Kansas House bill tightens restrictions on bail bondsmen




KU Statehouse Wire Service

A Kansas House bill being debated by the Corrections and Juvenile Justice Committee would create tighter restrictions on bail bondsmen to help legitimize the business.

The Kansas Bail Agents Association supported House Bill 2493 on Thursday, which would amend a 2013 Kansas statute and prevent a person convicted of a felony to be a bondsman, as well as requiring out of state bondsmen to sub-contract with a local bonding firm. The bill also seeks to make sexual relations between a surety and the subject of a surety agreement unlawful.

In its simplest terms, a surety bond is a financial guarantee that the subject will complete the work they have committed to. In reference to the bill, a surety is the company, or individual working for the company, that provides this promise.

The KBAA supported the bill as a means of the improving the legitimacy of bondsmen across the state.

"The reality of it is, if you're a bondsman, you probably shouldn't have a felony and bond out other criminals," said Kevin Barone, the legislative representative for the KBAA.

In written testimony, Shane Rolf, a bail bondsman in Olathe and KBAA executive vice president, supported the bill, writing that by outlawing sexual relationships between a surety and the subject of the surety, it would allow for an extra level of protection for the bondsman.

"There is not a bail bondsman I know who has not been offered sexual favors in exchange for posting bond," Rolf wrote. "By making this type of consensual sexual contact illegal, the bail bondsman can easily dispose of these offers."
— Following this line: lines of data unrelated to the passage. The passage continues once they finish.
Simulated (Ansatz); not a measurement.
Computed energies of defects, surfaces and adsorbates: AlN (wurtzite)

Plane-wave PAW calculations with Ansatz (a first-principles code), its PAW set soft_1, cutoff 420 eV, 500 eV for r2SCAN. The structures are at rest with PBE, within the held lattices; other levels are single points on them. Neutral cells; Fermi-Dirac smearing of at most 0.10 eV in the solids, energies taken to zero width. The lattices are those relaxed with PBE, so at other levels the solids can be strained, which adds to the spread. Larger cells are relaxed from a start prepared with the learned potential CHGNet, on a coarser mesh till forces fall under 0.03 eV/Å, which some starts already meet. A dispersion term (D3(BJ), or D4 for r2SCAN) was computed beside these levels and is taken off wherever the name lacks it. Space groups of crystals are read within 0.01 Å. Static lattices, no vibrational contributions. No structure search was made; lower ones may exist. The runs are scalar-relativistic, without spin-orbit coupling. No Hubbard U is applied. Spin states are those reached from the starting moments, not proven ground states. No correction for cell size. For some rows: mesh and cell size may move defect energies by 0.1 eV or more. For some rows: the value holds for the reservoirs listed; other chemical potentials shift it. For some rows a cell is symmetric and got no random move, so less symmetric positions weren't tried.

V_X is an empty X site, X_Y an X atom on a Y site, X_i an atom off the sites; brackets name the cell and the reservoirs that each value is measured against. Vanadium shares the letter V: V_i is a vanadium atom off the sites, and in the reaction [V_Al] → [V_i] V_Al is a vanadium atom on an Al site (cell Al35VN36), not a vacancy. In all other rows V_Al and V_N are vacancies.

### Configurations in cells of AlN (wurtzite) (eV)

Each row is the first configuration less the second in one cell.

Opponents of the bill Kevin Moriarty and Daniel Creitz, Chief Judge of the 10th Judicial District and Chief Judge of the 31st Judicial District, respectively, reached an agreement with Rolf and Barone to change the language on certain amendments proposed. After the agreement, Moriarty and Creitz agreed that they, as well as the Kansas District Judges Association, would like to be listed as neutral on the bill.